One strategy for handling the complex distribution of latencies from spontaneous text production is to avoid reporting central tendency altogether and to just count latencies that exceed a specific threshold, traditionally set at 2 s. “Pause” counting, a practice inherited from early research in speech production (see Rochester, 1973 for a review), has been widely adopted by writing researchers, with studies dating back to at least the mid-1990s (Foulin, 1995, 1998). As an approach to understanding writing latencies this has two disadvantages. First, researchers have to make an a priori decision about where to set the pause threshold. Current understanding of the processes that underlie text production does not provide a strong theoretical basis on which to make this decision. So while a 2 s threshold undoubtedly captures an interesting distinction – processing that occurs in the range zero to 2 s is very likely to be qualitatively different from processing that takes more than 2 s – the same could be argued for any threshold a researcher might care to choose between perhaps 250 ms and 10 s (Chenu et al., 2014). Moreover, as we have already discussed, interpretation of latencies depends on location within the text. A pause threshold that captures activity associated with content and syntax planning at the start of a sentence is likely to miss activity associated with orthographic processing mid-word.

A second disadvantage of pause counting is that dichotomizing latencies discards much of the information that is captured within a keystroke log or digitized handwriting trace. We therefore require statistical methods that model the variance across the full range of keystroke latencies (or similar measures from handwriting). These are described in papers by Hall et al., and by Roeser et al. in this special issue (and see also Baaijen et al., 2012; Chenu et al., 2014; Li, 2021).

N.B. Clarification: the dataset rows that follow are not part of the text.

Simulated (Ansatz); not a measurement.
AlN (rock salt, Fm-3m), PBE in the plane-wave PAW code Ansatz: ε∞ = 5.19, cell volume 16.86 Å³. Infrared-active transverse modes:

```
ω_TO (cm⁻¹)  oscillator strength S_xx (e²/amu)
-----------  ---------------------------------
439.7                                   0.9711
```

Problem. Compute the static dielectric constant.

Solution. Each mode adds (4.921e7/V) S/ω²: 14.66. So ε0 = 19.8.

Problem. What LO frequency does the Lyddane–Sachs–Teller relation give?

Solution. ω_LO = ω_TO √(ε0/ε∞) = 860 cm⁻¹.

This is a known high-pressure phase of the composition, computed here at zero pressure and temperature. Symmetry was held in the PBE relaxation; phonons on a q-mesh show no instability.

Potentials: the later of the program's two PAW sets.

Finally, interpreting keystroke or pen movement latencies in spontaneous production is complicated by the fact that output is rarely entirely linear: The sequence of letters, words and sentences in the final text typically does not map directly onto the sequence in which they were produced by the writer. The extent to which this is true varies depending on writer and task. However very few texts are produced without the writer engaging in some level of revision, even if just to correct typos or misspellings. For typewritten production this also means that writers are not always writing at the front edge of their text but instead jump around. For researchers aiming to infer cognitive process from keystrokes this means that latencies at a particular text location must be interpreted with reference to what happens next: The interkey interval before a sentence that is then written without editing has a different interpretation to the interval before a sentence that the writer modifies during production to change syntax or meaning. Given the cascading nature of the processing underlying fluent production, it is also necessary to interpret latencies in light of immediately preceding production. The interkey interval before a sentence that is written immediately after the preceding sentence has a different interpretation to the interkey interval before a sentence that is inserted following the writer jumping back within their text (see Hall et al., 2022).

A third reason why we might want to explore the writing timecourse data, quite apart from its importance in interpreting production latencies, is to capture and analyse the ways in which texts change and develop over the course of their production. Focus here is not on the order or duration of events, per se, but on how content and language develop over time. Both keystroke logging and versioning (capturing that state of the text at regular intervals during its composition; e.g., Lo Sardo et al., 2023) provide data that enable analysis of text development over time.

Researchers face two main issues here. First, these text-development data must be processed to provide meaningful summaries. Two common approaches to describe text development, include (non-)linearity and revision analyses, focusing on changes in the author’s point of inscription (location of text production) over time or changes in the produced content, respectively. This (non-)linear production has been analyzed using graphs, such as the LS-graph (Eva Lindgren & Sullivan, 2002) or Inputlog’s process graph (Leijten & Van Waes, 2013); as well as via global linearity measures, such as linear transitions between sentences (Baaijen et al., 2012). Revision analyses include counting the number of deleted characters and manual annotations of revision (e.g., Stevenson et al., 2006). However, most of these approaches require extensive manual annotation or inspection, and hence are not directly of practical use for large numbers of texts (but there are some exceptions, e.g., S-notation; Kollberg & Eklundh, 2002; or edit distances; Lo Sardo et al., 2023). This special issue provides two additional data-driven approaches to automatically identifying non-linearity and revision in text development (Buschenhenke et al., 2023; Conijn et al., 2021).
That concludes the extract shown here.